Look Both Ways Before You Start the Year.

Most of us will find ourselves this month looking, like its namesake, Janus, both backwards and forwards. Television shows will highlight the successes and failures of the year; we shall ponder our own highs and lows and as we make resolutions or start filling our pristine diaries, planning or simply hoping for a better future.

2021 was definitely a strange year and the temptation is to see it as one of endless lock-downs, disasters and civil unrest. From a news point of view, it certainly was. From a personal vantage point, it was something else entirely.

Reasons to be thankful

Last year, having received an additional wall calendar, I decided to dedicate it as a gratitude diary. Each day, I would fill in one event or experience that brought me joy. With only a couple of exceptions, I managed to complete something for every entry. I took as my guide Alice Earle’s wise saying that: Every day may not be good, but there is good in every day.

My gratitude diary
Image: Karen Costello-McFeat

Most of my entries were hardly newsworthy: a coffee with a friend, a trip to a nearby beauty spot, or an act of kindness. Yet, these are the stuff of life. Looking back over the year, I saw that it was filled with moments of joy amidst all the stress and restrictions. It was a good year.

Sustaining hope

For me, knowing that happiness can be found in the most challenging of circumstances gives me not only solace but hope. We need to feed our souls with a belief in the goodness of others and the possibility of positive outcomes, otherwise we will shrivel into despair. The world has never been just nor easy. The most cursory look at history tells us that. Yet it is still a wonderful place. Like Janus again, we can find balance by looking at it both ways and centre ourselves somewhere in the middle. By developing the practice of gratitude, we give ourselves the best defence against life’s ‘slings and arrows’.

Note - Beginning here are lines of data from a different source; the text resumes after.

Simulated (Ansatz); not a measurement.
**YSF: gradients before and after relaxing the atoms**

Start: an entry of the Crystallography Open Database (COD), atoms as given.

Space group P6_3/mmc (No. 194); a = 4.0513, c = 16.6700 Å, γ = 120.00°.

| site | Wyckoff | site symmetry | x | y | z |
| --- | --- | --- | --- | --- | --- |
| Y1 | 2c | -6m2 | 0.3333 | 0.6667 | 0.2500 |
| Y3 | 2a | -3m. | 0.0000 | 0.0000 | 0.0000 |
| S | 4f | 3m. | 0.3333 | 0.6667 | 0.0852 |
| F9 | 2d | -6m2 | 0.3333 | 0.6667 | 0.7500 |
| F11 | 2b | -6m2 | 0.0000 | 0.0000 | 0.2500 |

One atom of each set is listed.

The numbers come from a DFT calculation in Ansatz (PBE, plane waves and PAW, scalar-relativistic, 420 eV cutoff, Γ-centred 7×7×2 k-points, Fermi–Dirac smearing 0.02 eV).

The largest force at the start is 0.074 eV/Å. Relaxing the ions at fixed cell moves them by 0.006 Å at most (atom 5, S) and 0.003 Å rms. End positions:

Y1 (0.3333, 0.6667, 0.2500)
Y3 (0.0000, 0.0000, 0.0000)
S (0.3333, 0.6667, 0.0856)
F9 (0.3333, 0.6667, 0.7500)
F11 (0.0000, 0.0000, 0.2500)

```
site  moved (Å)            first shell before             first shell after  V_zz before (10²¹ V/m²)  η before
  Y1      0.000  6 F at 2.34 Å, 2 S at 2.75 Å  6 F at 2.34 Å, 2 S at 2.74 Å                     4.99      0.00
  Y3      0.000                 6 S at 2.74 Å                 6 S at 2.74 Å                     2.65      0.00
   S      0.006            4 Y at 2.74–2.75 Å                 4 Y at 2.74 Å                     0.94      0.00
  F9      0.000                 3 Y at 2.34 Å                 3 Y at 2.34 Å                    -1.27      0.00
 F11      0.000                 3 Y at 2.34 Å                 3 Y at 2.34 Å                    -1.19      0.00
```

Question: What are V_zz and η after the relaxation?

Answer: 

This year, I received two wonderful calendars again and I knew exactly what to do with the second. And when this year ends, I shall look forward to reading its entries.

Moominmamma would approve
Image: Karen Costello-McFeat

Looking forward

Two years ago, when I pondered what 2020 might bring, I did so with great optimism. By February, my diary was packed with planned visits from friends and family, a literary festival in Oxford and my own family’s reunion in the US. Of course, none of those things came to pass. This year, I am a little more circumspect.

And this is the problem with trying to guess the future. We often over-estimate how good or bad it is and forget to focus on the only time that actually counts, which is now.

A cause for celebration Image: Artturi Jalli on Unsplash

Perhaps we should be grateful to our current circumstances for reminding us of this. We literally cannot make plans only tentative goals. Whatever we schedule, we must be willing to change or rearrange or even cancel. This is hard. No-one wishes to be reminded of how slender a grasp one has on one’s life and those prone to be more controlling (as I confess I used to be) find this the hardest of all. We rant, we rage and some even throw tantrums – but it hardly changes anything.

But if we can embrace the current uncertainty as a metaphor for all of life, we can start to enjoy everything that it offers regardless of whether it meets our expectations or not. Of course, we need to make provisional plans for reunions and holidays, but we need not rely on them being fulfilled. There is a place for hope but not, I think, for expectation.

Exchanging expectation for hope

When we expect things to happen: our parcel to arrive the next day, our future vacation to be a success and our plans to go without a hitch, we are tempting fate. We are also likely to be sorely disappointed when things go awry, feeling somehow cheated of our ‘promised joy’.

If, however, we take the more humble approach of simply hoping for a good outcome, our disappointment is likely to be less keen and our ability to recover greater. Hope is a robust thing, as noted in Emily Dickinson’s wonderful poem: ‘Hope’ is the thing with feathers.

“Hope” is the thing with feathers – (314)

“Hope” is the thing with feathers –
That perches in the soul –
And sings the tune without the words –
And never stops – at all –

And sweetest – in the Gale – is heard –
And sore must be the storm –
That could abash the little Bird
That kept so many warm –

I’ve heard it in the chillest land –
And on the strangest Sea –
Yet – never – in Extremity,
It asked a crumb – of me.

Hope is not demanding. It simply continues through times of promise and adversity and ‘never stops – at all -‘ whereas thwarted expectation often ends right there with its accompanying misery.

So, let us hope this new year brings us all that our hearts yearn for, but should it not fulfil our desires, let us remember, with gratitude, all that it has provided.